Problems reading text with underscores

jswanson · February 13, 2013, 1:14pm

I am creating a list from items listed in a window and depending on the words I get different results when an underscore is included in the text. We just recently installed 12.1 on Linux systems.

Install_Default -> becomes Install.Default
Background_White -> becomes BackgroundWmte
Desert_Sand -> becomes “Desert Sand”

I have Contrast: on
The results are the same whether I include Background Color in the search properties. I have changed the tolerance from 20 to 80 and I get the same results.

What else can I do to accurately read text that includes an “_”.

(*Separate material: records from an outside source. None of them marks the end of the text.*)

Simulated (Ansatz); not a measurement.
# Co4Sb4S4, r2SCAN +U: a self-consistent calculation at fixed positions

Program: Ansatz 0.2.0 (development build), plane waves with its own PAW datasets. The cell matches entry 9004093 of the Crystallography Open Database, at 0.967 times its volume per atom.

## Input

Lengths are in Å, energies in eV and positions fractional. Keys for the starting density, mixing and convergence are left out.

EggplantMatt · February 18, 2013, 1:22am

The OCR engine has it’s origins in reading printed documents and as a result, it tends to see the underscore as just a line like those on a form. As a result, it’s generally discarded or simply ignored. You might have some luck if you use the “ValidCharacters” flag and include the underscore in the list, but this means that you also need to include the alphabet (upper and lower case) and any other characters that you need to read – when you use that flag, eggPlant will only return the characters that are included in the list. Here’s some sample code that creates a list of all the alphabet characters (plus a few elements of punctuation) and adds the underscore:

put A..z as list into alphas
put readText((143,123,268,174),validCharacters:(alphas & "_"))

jswanson · February 18, 2013, 10:51am

Quick question: Do I have to specify every letter or is the “A…z” sufficient?

put A…z as list into alphas

SenseTalkDoug · February 18, 2013, 6:12pm

The A…z notation is a “range” that includes every character from capital A through lowercase z (which as Matt mentioned also includes some punctuation characters that happen to have values that fall in between). So yes, that is sufficient to include all of the letters in between.

To be safe though, you should use quotes around the letters “A” and “z”. And if you want to be explicit about exactly which characters are allowed you might do it like this:

set alphaAndUnderscore to "A".."Z" &&& "a".."z" &&& "_"
put readText((143,123,268,174),validCharacters:alphaAndUnderscore)